Royal Greeeenidge: Walk This Way

Canary wharf

Most days, so long as it’s not raining slantways into my eyeballs, I like to go for a walk along the river Thames or through Royal Greenwich Park. Not because I’m posh but because they’re both within a 10-minute walk of my front door. I might not be posh but I am lazy. Walking slows the constant whir of my brain, stopping it getting too outsized for my head or scaring passers-by with its volume. Or at least that’s what I read on the internet so it must be true…Today walking through Royal Greenwich Park – you know it’s royal because Liz and Phil were laying some new concrete on the entrance to the flower garden, working hard for their money – I was nearly trodden into the ground as per usual by hordes of gangly Italian teenagers in primary-coloured jackets, marvelling at preeeedy Greenidge. They’re not wrong of course – not on the facts at least.

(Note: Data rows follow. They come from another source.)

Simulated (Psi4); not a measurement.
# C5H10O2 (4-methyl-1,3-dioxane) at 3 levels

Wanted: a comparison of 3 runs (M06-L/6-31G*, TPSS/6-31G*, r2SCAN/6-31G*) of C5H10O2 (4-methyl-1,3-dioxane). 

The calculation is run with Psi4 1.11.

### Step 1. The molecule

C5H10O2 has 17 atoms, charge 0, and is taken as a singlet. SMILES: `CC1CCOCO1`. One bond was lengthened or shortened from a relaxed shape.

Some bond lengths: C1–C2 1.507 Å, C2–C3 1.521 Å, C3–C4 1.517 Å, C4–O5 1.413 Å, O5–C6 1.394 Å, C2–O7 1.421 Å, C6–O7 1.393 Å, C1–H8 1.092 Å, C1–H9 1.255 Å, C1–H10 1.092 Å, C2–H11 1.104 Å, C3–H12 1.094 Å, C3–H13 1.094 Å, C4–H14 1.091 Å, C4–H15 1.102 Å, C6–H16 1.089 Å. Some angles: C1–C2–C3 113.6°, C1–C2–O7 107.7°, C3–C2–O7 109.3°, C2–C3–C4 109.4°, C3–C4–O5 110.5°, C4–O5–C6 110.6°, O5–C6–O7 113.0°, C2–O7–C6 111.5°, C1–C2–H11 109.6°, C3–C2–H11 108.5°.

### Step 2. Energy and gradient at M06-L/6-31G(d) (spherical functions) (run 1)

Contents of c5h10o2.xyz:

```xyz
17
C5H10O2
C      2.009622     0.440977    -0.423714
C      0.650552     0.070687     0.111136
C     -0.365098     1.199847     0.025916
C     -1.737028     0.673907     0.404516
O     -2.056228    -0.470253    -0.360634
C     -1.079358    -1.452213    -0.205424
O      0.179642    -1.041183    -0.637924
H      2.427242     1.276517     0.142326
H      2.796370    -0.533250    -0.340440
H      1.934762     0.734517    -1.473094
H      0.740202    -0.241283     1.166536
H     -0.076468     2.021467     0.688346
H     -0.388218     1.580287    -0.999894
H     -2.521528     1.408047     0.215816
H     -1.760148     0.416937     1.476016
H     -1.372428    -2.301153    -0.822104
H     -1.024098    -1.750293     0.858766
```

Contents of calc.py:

Living in Greenwich is a privelege I’m reminded of every time I canter down the river and glance left, taking in the Old Royal Naval College, the Queen’s House, the Royal Observatory, not to mention the yummy-mummies doing lunges round the park today while pushing their pre(co)cious offspring. Then when I glance right, I get to marvel at the river, the London skyline in the distance, Canary Wharf so close you can touch it. I know you’re not meant to like Canary Wharf but I kinda do. It’s what I imagined 2020 to look like when I first moved to London in 1998, but it had already arrived over two decades early: it was a time-travelling city. I remember the awe of travelling on the Docklands Light Railway at night and arriving at this homage to capitalism, all sharp edges and blinking lights rising up into the black sky. Even today, when I’ve been there oodles of times and know that those shiny blocks house nothing but accontants, brokers and seven branches of All Bar One and Pret A Manger, going to Canary Wharf still gives me the very same thrill. I’m easily amused.